[messaging] Comparing introduction secret schemes (was Re: Unlinkable rendezvous via human-sized keys)
Daniel Kahn Gillmor
dkg at fifthhorseman.net
Sun Mar 23 19:36:42 PDT 2014
On 03/23/2014 09:56 PM, Trevor Perrin wrote:
> Though I'm calling this "not great useability" because you still have
> to print and carry a deck of cards, handle card halves, and type in
> ~256 bits of ECDH key (51 base32 chars?).
you don't have to handle card halves at all, or type in anything if you
allow webcam/qrcode linkages. each card can have on it a qrcode and a
(very short, like two letters) tag. when you exchange cards with
someone else, you just give them a card, looking at it first. You write
the tag you gave them on the back of the card they gave you. You get
back to your terminal, scan the QR code, type in the two-letter tag
(which allows your terminal to select the right private key), and you're
on your way. i'm sure someone cleverer than i am could streamline this
even further.
> Some other changes:
>
> - If you're doing lookups through PIR mirrors instead of through the
> user's intro-cert directory, maybe you don't need to exchange the
> directory name? The PIR thing is still a huge question mark, but I'll
> pretend that works.
yeah, i'm still dubious about the PIR thing.

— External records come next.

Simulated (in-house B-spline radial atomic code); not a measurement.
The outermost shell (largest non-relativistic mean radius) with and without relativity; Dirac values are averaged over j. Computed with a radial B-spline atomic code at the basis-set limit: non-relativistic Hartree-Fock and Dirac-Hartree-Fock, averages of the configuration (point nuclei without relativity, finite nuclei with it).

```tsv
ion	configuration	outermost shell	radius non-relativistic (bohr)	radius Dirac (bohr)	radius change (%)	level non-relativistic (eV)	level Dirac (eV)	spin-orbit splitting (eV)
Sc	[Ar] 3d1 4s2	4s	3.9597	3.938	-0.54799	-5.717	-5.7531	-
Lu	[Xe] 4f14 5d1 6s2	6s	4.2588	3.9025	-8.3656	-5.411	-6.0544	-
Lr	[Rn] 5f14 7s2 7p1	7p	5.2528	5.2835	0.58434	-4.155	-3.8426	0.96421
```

> - Fingerprint or multi-use ECDH keys have the benefit that you get
> the user's long-term fingerprint which can be corroborated with
> 3rd-parties to make sure it's correct.
I agree that this is useful in some contexts, but it is in direct
opposition to the stated unlinkability goal.
If folks want to move from unlinkable to linkable identities, that's not
a particularly complicated problem (both parties use their established
channel to send each other proofs of their long-term keys), so i don't
see this as a huge downside. Going in the opposite direction (from
linkable to unlinkable identities) is basically impossible.